The raiding unit that made best use of the jeep as weapon as much as transport was the lesser-known raiders of *Popski's Private Army,* also operating in the British Eighth Army advance areas, both as raiders and intelligence-gatherers. Indeed, General Sir Bernard Montgomery described the unit of less than a hundred men as *the most effective intelligence-gathering unit of the war....*
PPA used the jeep, usually with a .50 and .30 Browning, sometimes with a British Bren or captured paired German MG34s or 42s facing rearward as *getaway guns,* though Italian weapons, a former Messerschmitt aircraft 20mm autocannon and even a flamethrower were among the hardware adapted to their jeeps. Occasionally encountering a German or Italian armoured car or light tank at intersecting route roadblocks, American bazookas were one answer, but the .50 Brownings were said to be quite capable as well, and more certain at night-though the mad Irishman with the flamethrower must have gotten their attention.
Popski's personal jeep, it should be noted, mounted a pair of .50 Brownings, and they were the M2 heavy barreled model, not the lighter barrel aircraft guns that couldn't stand up to sustained bursts in ground fire use.
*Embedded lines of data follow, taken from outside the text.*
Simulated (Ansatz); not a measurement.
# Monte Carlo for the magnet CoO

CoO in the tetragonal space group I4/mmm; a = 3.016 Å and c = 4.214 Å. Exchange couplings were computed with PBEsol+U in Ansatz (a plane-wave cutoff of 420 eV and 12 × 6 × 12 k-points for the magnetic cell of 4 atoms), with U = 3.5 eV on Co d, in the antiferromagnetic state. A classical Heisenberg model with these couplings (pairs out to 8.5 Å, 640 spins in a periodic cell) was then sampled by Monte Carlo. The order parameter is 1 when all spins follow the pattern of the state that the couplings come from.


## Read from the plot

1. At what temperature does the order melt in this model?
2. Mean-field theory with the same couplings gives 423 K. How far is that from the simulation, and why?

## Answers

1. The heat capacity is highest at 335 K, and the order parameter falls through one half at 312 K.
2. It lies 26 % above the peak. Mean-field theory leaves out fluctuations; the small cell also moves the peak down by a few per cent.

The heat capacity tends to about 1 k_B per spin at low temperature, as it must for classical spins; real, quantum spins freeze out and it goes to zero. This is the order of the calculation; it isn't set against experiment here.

After the fighting in the Western Desert was concluded, Popski's band relocated operations to Italy, where they worked their way behind the German lines again, further assisting both the British forces and Pattons with route teconnaisance and expectations as to German resistance in the villages and towns they were entering. And so PPA continued, all the way to Venice, thence on to Vienna, where they met up with occupying Russian forces, and things took an interesting turn of events- but though the Soviet forces may have trifled with some Brits, they found that the Gurkhas and PPA were a bad choice for such games.